24/04/2012, 07:30:33 AM

by Peter Goddard

Let’s play a game.

Add another word to the following to make a popular phrase… “Tax _____”

What did you answer? Burden? Evasion? Avoider? Loophole?

Whatever it was, the chances are you weren’t thinking anything positive. “Tax hero”? “Tax Embracer”? Unlikely.

The debate around tax, on both side of the political divide always seems to revolve around who isn’t paying enough, who is benefitting too much and inevitably, who is cheating.

But whilst the activities of UK Uncut and their ilk play a valuable role in exposing corporations and individuals who are paying far less than their perceived fair share, are we missing a trick on the other side of the equation?

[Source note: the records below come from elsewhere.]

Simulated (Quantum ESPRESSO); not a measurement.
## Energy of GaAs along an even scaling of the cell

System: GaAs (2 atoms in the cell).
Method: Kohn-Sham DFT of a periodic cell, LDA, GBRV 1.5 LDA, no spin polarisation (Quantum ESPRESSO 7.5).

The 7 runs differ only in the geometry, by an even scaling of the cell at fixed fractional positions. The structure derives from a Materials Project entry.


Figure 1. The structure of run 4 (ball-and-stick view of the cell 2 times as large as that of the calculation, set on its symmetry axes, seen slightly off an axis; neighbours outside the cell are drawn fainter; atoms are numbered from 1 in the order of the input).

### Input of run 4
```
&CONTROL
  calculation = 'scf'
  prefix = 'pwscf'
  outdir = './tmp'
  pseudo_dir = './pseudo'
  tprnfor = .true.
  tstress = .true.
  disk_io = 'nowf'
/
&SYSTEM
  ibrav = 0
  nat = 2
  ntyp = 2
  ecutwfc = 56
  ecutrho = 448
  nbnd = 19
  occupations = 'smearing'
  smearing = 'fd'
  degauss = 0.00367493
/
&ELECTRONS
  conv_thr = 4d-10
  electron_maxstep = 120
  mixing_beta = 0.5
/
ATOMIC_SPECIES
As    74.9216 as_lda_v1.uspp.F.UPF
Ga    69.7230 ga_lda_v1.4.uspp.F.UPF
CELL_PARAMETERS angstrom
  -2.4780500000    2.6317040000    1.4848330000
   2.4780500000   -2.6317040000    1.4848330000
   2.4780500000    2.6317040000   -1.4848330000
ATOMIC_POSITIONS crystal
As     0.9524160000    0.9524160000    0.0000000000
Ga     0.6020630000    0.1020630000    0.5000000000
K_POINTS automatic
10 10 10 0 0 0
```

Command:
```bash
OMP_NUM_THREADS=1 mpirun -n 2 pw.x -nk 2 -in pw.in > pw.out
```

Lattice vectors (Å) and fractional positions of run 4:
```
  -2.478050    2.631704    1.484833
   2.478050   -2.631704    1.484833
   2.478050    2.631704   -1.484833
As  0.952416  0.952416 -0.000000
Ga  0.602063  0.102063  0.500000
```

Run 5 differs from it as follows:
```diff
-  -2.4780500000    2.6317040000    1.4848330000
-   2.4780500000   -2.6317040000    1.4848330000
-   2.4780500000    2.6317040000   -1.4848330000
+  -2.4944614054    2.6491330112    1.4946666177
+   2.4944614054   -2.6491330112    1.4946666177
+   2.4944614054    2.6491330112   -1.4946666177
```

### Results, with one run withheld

When I donate £25 to Save the Children, I receive an effusive thank you and the assurance that I have bought ‘safe birth kits’ for five women giving birth at home.

When I give £10 a month to adopt a leopard with the World Wildlife Fund, I receive an effusive ‘thank you’ from the recipients. I also receive regular updates about my newly-saved jaguar and, if I want, a cuddly toy.

And yet when I pay thousands of pounds each year to HMRC, what do I get? To stay out of prison.

Whilst I am a huge fan of not going to prison, it is hardly surprising that thousands of people and companies choose to minimise the amount of tax they pay, sometimes using the mechanism of giving money to charity to reduce their payments.

Either way, the individual is paying out, but at least with charity they have a feeling of wellbeing and a cuddly leopard to show for it.

So why is nobody making any attempt to celebrate the people who do indeed “pay their way”?